ADVISORY BOARD AGREEMENT
THIS AGREEMENT is dated for reference _____________________, 2007 (the “Effective Date”).
BETWEEN:
PANTERA PETROLEUM INC., a body corporate with offices at 000 Xxxxxxxx Xxxxxx, Xxxxx 000, Xxxxxx, Xxxxx 00000
(the “Company”)
AND:
________________________, an individual with an address at ________________________________________
(the “Advisor”)
WHEREAS:
A. The Company is engaged in exploration and exploitation of oil and gas resources and properties (the “Business”);
B. The Advisor is knowledgable in, among other things, the oil and gas industry;
C. The Company seeks to receive advisory services from the Advisor, and the Advisor seeks to provide such services to the Company under the terms and conditions contained herein; and
D. As consideration for such services, the Company wishes to issue shares of the Company’s common stock.
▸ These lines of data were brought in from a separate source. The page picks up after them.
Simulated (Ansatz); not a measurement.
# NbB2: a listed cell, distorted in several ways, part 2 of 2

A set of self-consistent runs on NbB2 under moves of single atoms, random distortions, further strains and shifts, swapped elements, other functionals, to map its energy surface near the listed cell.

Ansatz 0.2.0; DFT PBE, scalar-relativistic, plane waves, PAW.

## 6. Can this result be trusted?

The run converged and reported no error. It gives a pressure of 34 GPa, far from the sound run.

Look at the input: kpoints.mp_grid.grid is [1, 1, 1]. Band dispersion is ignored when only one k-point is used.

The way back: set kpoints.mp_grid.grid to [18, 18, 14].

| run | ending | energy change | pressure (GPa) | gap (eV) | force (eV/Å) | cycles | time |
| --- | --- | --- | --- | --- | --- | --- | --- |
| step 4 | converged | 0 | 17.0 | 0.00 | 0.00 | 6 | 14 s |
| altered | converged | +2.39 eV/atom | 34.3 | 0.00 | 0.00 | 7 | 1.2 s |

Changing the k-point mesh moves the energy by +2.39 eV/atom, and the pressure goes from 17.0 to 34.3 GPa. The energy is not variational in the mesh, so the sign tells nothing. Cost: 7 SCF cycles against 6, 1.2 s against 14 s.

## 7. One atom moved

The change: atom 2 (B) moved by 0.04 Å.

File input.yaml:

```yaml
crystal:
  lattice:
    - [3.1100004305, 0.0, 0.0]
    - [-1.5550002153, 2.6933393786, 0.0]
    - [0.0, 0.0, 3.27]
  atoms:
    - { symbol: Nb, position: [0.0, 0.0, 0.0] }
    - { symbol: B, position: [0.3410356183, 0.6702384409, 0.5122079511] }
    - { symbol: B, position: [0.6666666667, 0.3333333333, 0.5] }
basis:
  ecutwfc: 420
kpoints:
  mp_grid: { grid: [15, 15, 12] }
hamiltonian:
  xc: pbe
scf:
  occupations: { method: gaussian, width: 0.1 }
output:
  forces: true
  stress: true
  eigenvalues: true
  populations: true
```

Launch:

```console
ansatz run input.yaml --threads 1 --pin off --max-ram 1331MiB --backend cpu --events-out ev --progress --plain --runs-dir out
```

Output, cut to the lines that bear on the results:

NOW THEREFORE THIS AGREEMENT WITNESSES that in consideration of the mutual covenants and promises set forth herein, and for other good and valuable consideration, the receipt and sufficiency of which is hereby acknowledged by each, the parties hereto agree as follows:
ARTICLE 1
APPOINTMENT
1.1 Appointment of Advisor. The Company hereby agrees to appoint the Advisor as a member of the Company’s Advisory Board (the “Advisory Board”) and the Advisor hereby agrees, upon appointment, to provide the services set out in Article 2 hereof to the Company upon the execution of this Agreement.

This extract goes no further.